What your editor is really saying . . .
When you get your edits back:
“Your manuscript has a lot of potential.” = You’ve got a lot of revision ahead of you.
“You use so much description!” = Your adjectives are too many and your diction too pretentious.
“I think this could be a great tool for [insert insanely specific market here].” = Nobody but your family and the five people interested in fountain-coin-collecting is going to buy your book.
“I think there is definitely a specific niche market for your book.” = If your marketing rep can find that niche market, she/he will deserve a huge raise!
“Don’t be alarmed by the amount of text I’m suggesting you remove. It’ll help bring focus to the story.” = Your book is too damn long, and nobody will read past the first 30 pages.
When you encounter a problem/issue:
Dear Editor, Why was the foreword/preface/introduction/afterword left out of my book?
“My apologies; it must have gotten overlooked somewhere along the way.” = You never sent it to me, you dimwit.
Dear Editor, Why does the endorsement read differently than the one I actually sent in?
“I reduced the word count on your endorsement because it wouldn’t fit on the back cover otherwise.” = Your endorser has written stupid things, and I’m making him/her look smarter than he/she really is.
Dear Editor, Why is my book so expensive?
“The higher the word count, the more expensive the price.” = Printing is expensive. You rambled on for two hundred pages and didn’t cut what I asked you to cut.

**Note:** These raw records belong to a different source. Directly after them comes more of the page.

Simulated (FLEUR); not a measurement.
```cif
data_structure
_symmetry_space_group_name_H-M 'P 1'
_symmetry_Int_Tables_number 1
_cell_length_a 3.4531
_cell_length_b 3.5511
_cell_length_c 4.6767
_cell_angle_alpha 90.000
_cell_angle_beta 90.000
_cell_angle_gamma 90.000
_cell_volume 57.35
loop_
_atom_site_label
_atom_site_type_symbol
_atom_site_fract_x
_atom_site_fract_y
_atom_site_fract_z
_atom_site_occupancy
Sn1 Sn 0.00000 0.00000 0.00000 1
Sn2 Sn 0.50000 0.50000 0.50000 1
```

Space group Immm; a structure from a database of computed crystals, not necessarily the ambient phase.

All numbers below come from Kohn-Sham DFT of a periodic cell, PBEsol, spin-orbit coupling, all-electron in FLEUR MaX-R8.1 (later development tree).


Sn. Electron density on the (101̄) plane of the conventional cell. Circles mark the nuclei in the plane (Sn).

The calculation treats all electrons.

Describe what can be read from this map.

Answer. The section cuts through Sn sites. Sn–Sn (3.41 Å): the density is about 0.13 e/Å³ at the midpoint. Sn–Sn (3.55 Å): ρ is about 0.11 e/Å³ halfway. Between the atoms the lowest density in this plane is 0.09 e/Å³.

Dear Editor, Why is there a different teaser on my cover than the one I sent in?
“Authors often have trouble trying to write their own teasers because they’re too close to the material. I merely took what you wrote and refined it for maximum marketability.” = Your teaser sucked.
***Another great line straight out of a real-live, contracted book (a line that may or may not have been revised in editing):
“Adolph knew their relationship was coming to a showdown.”